Sunday, September 20, 2009

Shadows & Silver IRC Channel

Sherincall put up an IRC channel for us: #shadowsandsilver on irc.nwn2source.net. While we'll primarily be using it for dev chats, random folks are welcome to join and talk about the project, too. We hope to see some of the folks who are interested in the project popping up soon.

Friday, September 11, 2009

Further thoughts: race as a literary device

I went to the theater this weekend after stumbling upon a movie review by an author for whose views I have tremendous respect. The film in question: District 9. I never saw any advertisements for this film, nor even heard about it before reading the review. But once I'd finished the article I was determined to see it and was not disappointed.

I'll not go into a plot synopsis here (Latham details it much better than I could); suffice it to say, though, District 9 is a film about racism. I was awed at how, as I watched the persecution of aliens during its run, I was constantly reminded of the horrors of our own history. It was not so long ago that we treated our fellow human beings this way. In some ways, we still do.

One particular scene that struck me was when Wikus, an agent of a private military chosen to serve eviction notices to the aliens living in District 9, discovers a shack full of Prawn eggs. He details what an exciting find it is, then proceeds to kill the eggs, burning down the shack around it, laughing as he hears the screams of the prawn larva. As I watched that scene, I admit, I almost cried. And then I began to wonder: why was it so powerful to see the slaughter of something so repulsive, so emphatically inhuman?

The purpose of non-human life in good fiction is solely to reflect humanity in a distilled form. Whether it's the alien wretches of District 9 showing us the poor and destitute of Africa or the etherial elves of Tolkien showing us the beauty and potential of a race in harmony with the earth, we are always looking into a mirror. When we see the friendship of Legolas and Gimli, we see the reconciliation of the traditional and the mystical. When we see the journey of Frodo we see the cost of goodness. When we hear the cries of the alien larva, we hear the cries of children of the genocides in Rwanda and Uganda.
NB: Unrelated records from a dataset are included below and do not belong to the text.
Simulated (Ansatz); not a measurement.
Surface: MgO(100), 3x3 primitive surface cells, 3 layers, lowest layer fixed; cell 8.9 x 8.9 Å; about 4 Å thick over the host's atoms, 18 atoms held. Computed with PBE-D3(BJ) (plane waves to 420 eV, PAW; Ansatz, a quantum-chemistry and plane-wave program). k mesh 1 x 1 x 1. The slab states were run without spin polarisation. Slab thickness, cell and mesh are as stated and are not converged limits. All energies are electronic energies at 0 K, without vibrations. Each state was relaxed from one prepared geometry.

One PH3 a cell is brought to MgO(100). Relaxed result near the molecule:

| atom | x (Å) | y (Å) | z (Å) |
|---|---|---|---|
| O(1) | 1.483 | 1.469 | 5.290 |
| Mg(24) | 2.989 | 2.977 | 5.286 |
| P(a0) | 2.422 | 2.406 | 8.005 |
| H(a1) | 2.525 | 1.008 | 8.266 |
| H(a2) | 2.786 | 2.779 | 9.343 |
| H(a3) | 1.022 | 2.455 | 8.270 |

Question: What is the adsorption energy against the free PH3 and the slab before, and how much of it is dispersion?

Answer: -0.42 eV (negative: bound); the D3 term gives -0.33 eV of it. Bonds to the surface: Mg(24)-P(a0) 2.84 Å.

We see both the beautiful and the wretched reflected in the depictions of non-humans in fiction. We want to embrace some and ignore the rest, like Ebenezer Scrooge, happy to see the merry-making, but begging the Ghost of Christmas Present to remove Ingorance and Want from our sight. But it's essential that we look at both and not forsake one for the other. Humanity is a beautiful thing, but it is also a terrible one. It is only in seeing ourselves in the mirror that we can examine who we truly are and how we might grow. Good fiction will constantly hold that mirror up.